The anonymous user, who claimed to have worked at Lyft, painted a lurid picture of how employees abused their unusually high access to customer data. Some would look up their ex-romantic partners, while others check whether their significant others were headed where they said.
This user claimed to have 'seen employees' do all this and more, including stalking attractive people they'd met while taking the multi-rider Lyft Line service. They'd even use the access to look up the 'rider ratings' and personal information of executives at Lyft and other companies -- one bragged about snagging Facebook CEO Mark Zuckerberg's phone number -- as well as Hollywood actresses and porn stars, according to The Information.
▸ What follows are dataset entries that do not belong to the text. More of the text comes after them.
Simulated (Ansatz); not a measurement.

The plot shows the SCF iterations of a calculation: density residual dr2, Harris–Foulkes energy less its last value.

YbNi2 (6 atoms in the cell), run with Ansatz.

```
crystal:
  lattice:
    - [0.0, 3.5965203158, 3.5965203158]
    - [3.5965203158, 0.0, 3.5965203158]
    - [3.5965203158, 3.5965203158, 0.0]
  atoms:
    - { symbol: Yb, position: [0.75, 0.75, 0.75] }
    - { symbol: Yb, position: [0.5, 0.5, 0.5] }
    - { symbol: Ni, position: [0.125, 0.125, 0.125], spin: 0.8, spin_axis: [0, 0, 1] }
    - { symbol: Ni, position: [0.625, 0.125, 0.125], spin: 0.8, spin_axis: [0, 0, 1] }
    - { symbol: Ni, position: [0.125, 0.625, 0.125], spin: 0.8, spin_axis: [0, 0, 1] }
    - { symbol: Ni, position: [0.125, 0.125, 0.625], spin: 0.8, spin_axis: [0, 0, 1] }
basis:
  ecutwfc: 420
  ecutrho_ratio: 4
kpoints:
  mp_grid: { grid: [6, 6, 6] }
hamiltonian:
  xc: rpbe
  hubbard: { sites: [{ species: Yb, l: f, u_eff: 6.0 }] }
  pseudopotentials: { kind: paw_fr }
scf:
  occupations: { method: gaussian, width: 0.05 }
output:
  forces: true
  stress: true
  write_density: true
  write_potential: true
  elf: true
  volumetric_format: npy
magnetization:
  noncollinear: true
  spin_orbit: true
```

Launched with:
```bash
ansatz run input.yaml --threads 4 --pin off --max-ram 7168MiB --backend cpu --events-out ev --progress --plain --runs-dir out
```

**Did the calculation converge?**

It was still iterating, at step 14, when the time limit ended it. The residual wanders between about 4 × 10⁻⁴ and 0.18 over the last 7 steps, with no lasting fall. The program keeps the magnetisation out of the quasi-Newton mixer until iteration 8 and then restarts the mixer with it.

Each query into the customer database is logged and attributed to a specific employee, according to a statement provided to The Information. All employees are trained in data privacy and responsible use policy, which prohibit abusing customer data for reasons other than required by that employee's specific role. And, of course, they're required to sign confidentiality and "responsible use" agreements barring them from accessing, using or disclosing customer data beyond their job needs.
At least these are standard expectations for responsibility for a company handling customer data. Uber got in trouble two years ago for giving employees similar access to its user information in its 'God View' program, but characteristically didn't overtly restrict its workers from abusing it until the company was slapped with a $20,000 fine by the NY Attorney General's office.
We've reached out to Lyft for comment and will include it when we hear back.